Vulnerability Scanning Over Time

Vanilla Nessus vulnerability is very good at providing you a point in time view of vulnerability scan data. It's not very good at looking at this data over time. Nessus-analyzer attempts to solve this by sending data to MongoDB.

Configuration

To use the "send to MongoDB" features you need to configure your config.yaml file. A config.yaml.example files is provided as a starting point.

# Configure database environments
# Required fields are: server, port, database, collection

development:
  server:     devmongo
  port:       27017
  database:   nessus
  collection: scans

production:
  server:     mongo
  port:       27017
  database:   nessus
  collection: scans

Sending data to MongoDB

On the command line you can use the --mongo <database> flag to specify one of the databases defined in config.yaml. Optionally, you can tag the scan data with one or more tags. Syntax is --tag tag1,tag2,tag3. Tags need to be separated by commas, with no spaces.

Data Structure

MongoDB is a NoSQL database that enforces no document structure. Documents are stored as JSON objects. For Ruby, this means that we use hashes. Our structure is a scan holds many hosts that have embedded events. Our MongoDB collection (I recommend calling this "scans") holds documents that represent hosts. These host documents have an array of embedded documents that represent scan events.

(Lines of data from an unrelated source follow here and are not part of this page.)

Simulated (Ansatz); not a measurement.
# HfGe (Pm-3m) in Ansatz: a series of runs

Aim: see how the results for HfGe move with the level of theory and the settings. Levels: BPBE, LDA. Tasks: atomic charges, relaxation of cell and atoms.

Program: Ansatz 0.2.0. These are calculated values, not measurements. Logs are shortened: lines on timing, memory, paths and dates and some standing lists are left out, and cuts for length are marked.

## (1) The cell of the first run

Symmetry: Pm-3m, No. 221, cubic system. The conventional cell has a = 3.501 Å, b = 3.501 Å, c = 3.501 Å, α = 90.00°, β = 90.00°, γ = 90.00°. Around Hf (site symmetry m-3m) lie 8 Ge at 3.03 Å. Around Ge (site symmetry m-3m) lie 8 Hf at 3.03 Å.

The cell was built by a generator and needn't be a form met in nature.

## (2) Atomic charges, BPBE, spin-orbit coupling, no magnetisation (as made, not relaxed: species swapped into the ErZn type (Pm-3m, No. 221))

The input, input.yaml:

Doesn't this denormalize my data?

Yes. Nessus events are generated by plugins. One plugin may generate multiple events. Trying to reference event data from scan data is difficult (and I'm not sure it's worth the effort) because I can't find any documentation on what makes an event unique . If you have an idea on how to do this let me know.

Querying Data

MongoDB has excellent documentation on queries. Also, we have some example queries that may help get you started. If you're putting any meaningful amount of data into MongoDB you are going to want to create some indexes. Here are some ideas to get you started.

Example

$ ./nessus-analyzer.rb -f report.nessus -d development -t web,dev

Sends data from the report.nessus file to the development database and tag it with web and dev tags.

Why MongoDB?

It has a Ruby driver. The docs are great. We already had one at work.